Grant said, "Foods rich in lysine..."

Comment Re:Nope (Score 1) 790

Stability Control is a superset of Traction Control. You can have Traction Control without Stability Control

Those two statements contradict each other. Do you mean SC is a subset of TC? If SC is a superset of TC, then you can have SC without TC, but not TC without SC.

Since I can't draw an image here, imagine a circle around the standard car (standard as in "normal", not "manual transmission") below that encompases only itself, then another circle around Standard+TC (since you can't have Traction Control without a standard car), then finally a big circle around all three:

Standard -> TC -> SC

SC contains many other possible components (active suspension, independent braking, etc), (afaik, it always includes TC) so you'll have other components next to TC that are included in the SC set.

So you can peel back the layers, remove the SC layer and you can still have a standard car with or without TC.

Thus, SC is a superset that encompasses TC and other components.

Comment Re: I don't understand google+ (Score 1) 210

slightly OT, but its something I wonder about. suppose you are not a fan of the company Google, and you avoid as many of their services as you can. you never joined g+ and you block most of google's domains. you hate their spying and corporate lack of ethics.

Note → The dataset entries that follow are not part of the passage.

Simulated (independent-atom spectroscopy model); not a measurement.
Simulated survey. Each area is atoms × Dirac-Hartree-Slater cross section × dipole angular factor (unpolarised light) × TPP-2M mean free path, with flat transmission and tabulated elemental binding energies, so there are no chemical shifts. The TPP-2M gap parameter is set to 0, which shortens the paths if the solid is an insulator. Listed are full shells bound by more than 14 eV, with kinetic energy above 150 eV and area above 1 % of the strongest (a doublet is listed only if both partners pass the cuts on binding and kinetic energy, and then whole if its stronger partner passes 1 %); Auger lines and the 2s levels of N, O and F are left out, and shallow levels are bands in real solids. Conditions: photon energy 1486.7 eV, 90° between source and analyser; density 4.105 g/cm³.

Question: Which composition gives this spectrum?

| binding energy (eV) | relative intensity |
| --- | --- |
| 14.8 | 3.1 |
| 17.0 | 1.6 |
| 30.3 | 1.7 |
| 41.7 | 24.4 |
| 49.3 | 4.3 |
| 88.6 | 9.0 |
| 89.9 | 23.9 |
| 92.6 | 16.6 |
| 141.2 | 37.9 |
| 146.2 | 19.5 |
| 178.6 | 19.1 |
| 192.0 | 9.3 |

now, suppose you are a tech worker and the company you work for gets bought by google. oh oh....

I don't think google puts strong pressure on employees to "drink the koolaid" - as long as you use the tools you need to get your job done (like Gmail, Google Docs, and Hangouts), then they don't really put much pressure on your to use their entire suite of tools, like GooglePlus. Since G+ is so deeply integrated, you might need a G+ profile with your work address, but you don't need to build a network or post your cat pictures on your personal G+ profile.

Though all of the Google employees I know got there through acquisitions, and still work (mostly) with their original team, they haven't been fully assimilated into the Google collective.

I used to work for a company that was very deep into social networking -- none of the developers in my team used their product (aside from shared test accounts) because they don't like social networking in principle. No one cared or tried to coerce anyone to use the product, as long as we got the job done, that was all that mattered.

Comment Re:There IS the Data Liberation Front (Score 1) 210

There are good things Google does, one is the ability to export your user data, including posts.

If you use this, export in JSON format, not HTML. You can use tools such as jq to export specific records, including your source marked-up text.

This allows you to re-post content elsewhere (though that can still be work).

That is nice, but for affected users it hardly makes up for shutting down the service -- kind of like a university shutting down while you're mid way through your degree program and telling you "No worries... here's a copy of your transcript, you can transfer your credits to a new school... well, if you can find a school that will accept them!"

Comment Who knows how long it will last? (Score 5, Interesting) 210

Who wants to spend lots of time building a Google Plus network and posting there regularly when Google has a habit of shutting down services with little warning?

At least you have some assurance that Facebook is not going to stop being Facebook, but Google could decide that Google Plus is not worth continuing and shut it down.

Comment Re:No secure download (Score 3, Informative) 79

Um, the checksum is the binary's MD5 hash. It's not "stored" with the binary. The hashes are listed in that second link I provided, which is an SSL page. To verify the binary's integrity, run a md5 sum generator on the binary and compare the hash you get with the hash listed on the SSL page.

That would be more meaningful if the link to the MD5 checksums was not on the same non-SSL page as the link to the binaries, so is subject to manipulation -- an attacker can make it point anywhere they want, and unless a user "knows" that the checksum page is supposed to be SSL, they'd never know (yes, you gave the SSL page, but how do I know that you're not an attacker and that you gave me a fake page that you happened to upload to an Oracle server?). Likewise, if someone can alter the binary on the repo, who is to say that they can't alter the checksum file as well?

There's one well-established method to validate downloads, and that is to use a cryptographic signature (with a well protected private key, the signature should be generated on a completely offline computer.

MD5 verification may be "good enough" for most uses, but it's very weak authentication.

If they match, you got a good download. If they don't, then you got a bad download and you shouldn't install it.
Geez, I can't believe this has to be explained on Slashdot.

You seem to be confusing download verification with authentication -- they are different concepts.

Comment Re:No secure download (Score 2) 79

For Standard Edition JDK or JRE:

http://www.oracle.com/technetwork/java/javase/downloads/index.html

click which package you want to download, and then on the download page click the checksum link

https://www.oracle.com/webfolder/s/digest/8u31checksum.html

There's no bundleware like the Ask toolbar with the java installer from Oracle's website.

A simple checksum stored with the binary is not a means of authentication, it's only a means to validate that there was no file corruption on download (since an attacker can update the checksum(s) at the same time he modifies the binary). Something like a cryptographic signature would be needed for authentication (with a validated means of public key distribution)

Since the download link does not use SSL, even if you trust that no one has corrupted Oracle's repository, you have no assurance that the file you download hasn't been modified in-transit using a man-in-the-middle attack.